During its initial years, the GR published Yusef Komunyakaa’s early poetry–two decades before Komunyakaa received the Kingsley Tufts Poetry Award and the Pulitzer Prize–and one of Lewis Nordan’s first stories to appear in print. In 1988, the GR awarded its Literary Prize to Larry Brown for a very early story that Margaret Atwood soon after selected for Best American Short Stories. More recently, we’ve featured debut or early-career work from Christine Sneed, Megan Mayhew Bergman, David James Poissant, and Jesse Goolsby. We published Benjamin Percy back in 2003, and that story, “The Language of Elk,” became the title story of his first collection–and of course, Percy now has four novels, a craft book, a third story collection on the way from Graywolf, and a sci-fi trilogy to be published by Houghton Mifflin Harcourt.

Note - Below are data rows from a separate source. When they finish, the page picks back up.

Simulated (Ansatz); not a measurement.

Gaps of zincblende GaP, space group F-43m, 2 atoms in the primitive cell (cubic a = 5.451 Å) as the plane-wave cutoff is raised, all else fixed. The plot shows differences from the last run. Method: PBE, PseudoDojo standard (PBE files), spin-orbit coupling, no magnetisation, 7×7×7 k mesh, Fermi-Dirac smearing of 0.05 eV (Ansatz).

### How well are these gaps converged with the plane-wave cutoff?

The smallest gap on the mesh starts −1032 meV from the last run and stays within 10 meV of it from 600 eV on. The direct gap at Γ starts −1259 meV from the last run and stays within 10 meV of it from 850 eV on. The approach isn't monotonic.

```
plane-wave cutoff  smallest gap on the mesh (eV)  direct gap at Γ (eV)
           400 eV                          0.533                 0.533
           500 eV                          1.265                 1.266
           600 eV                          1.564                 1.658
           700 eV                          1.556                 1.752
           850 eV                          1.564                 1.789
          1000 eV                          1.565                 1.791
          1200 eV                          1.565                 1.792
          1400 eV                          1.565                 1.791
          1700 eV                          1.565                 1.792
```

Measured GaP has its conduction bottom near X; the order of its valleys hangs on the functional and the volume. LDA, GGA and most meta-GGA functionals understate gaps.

From the other side of the process, editors of The Greensboro Review have also gone on to establish prominent journals and presses, and have had great literary success in their own right–including Claudia Emerson (winner of the Pulitzer Prize and poet laureate of Virginia), Kelly Link (MacArthur ‘Genius’ recipient and Pulitzer Prize finalist) and Ansel Elkins (Yale Younger Poets Prize and NEA Fellow), to mention just a few.

The journal is published by the faculty and students of the Master of Fine Arts Writing Program at UNC Greensboro. What kinds of experience do your students get working on the journal?

Our graduate students in creative writing serve as editors and editorial interns on The Greensboro Review, reading and responding to poems and stories from around the world. This year we’ve had a record number of submissions, which leads to a lot of lively discussion in our editorial deliberations. The GR is what longtime director and editor Jim Clark called an “editing laboratory,” so students undertake every stage of the process–from calling up writers to accept their pieces, to writing lengthy query letters and going back and forth with authors on everything from larger-scale structural changes to finer points of The Chicago Manual of Style. We believe that this collaborative and intensive approach helps make the writing shine, but also gives our graduates an impressive set of skills to bring to any writing or editorial pursuit.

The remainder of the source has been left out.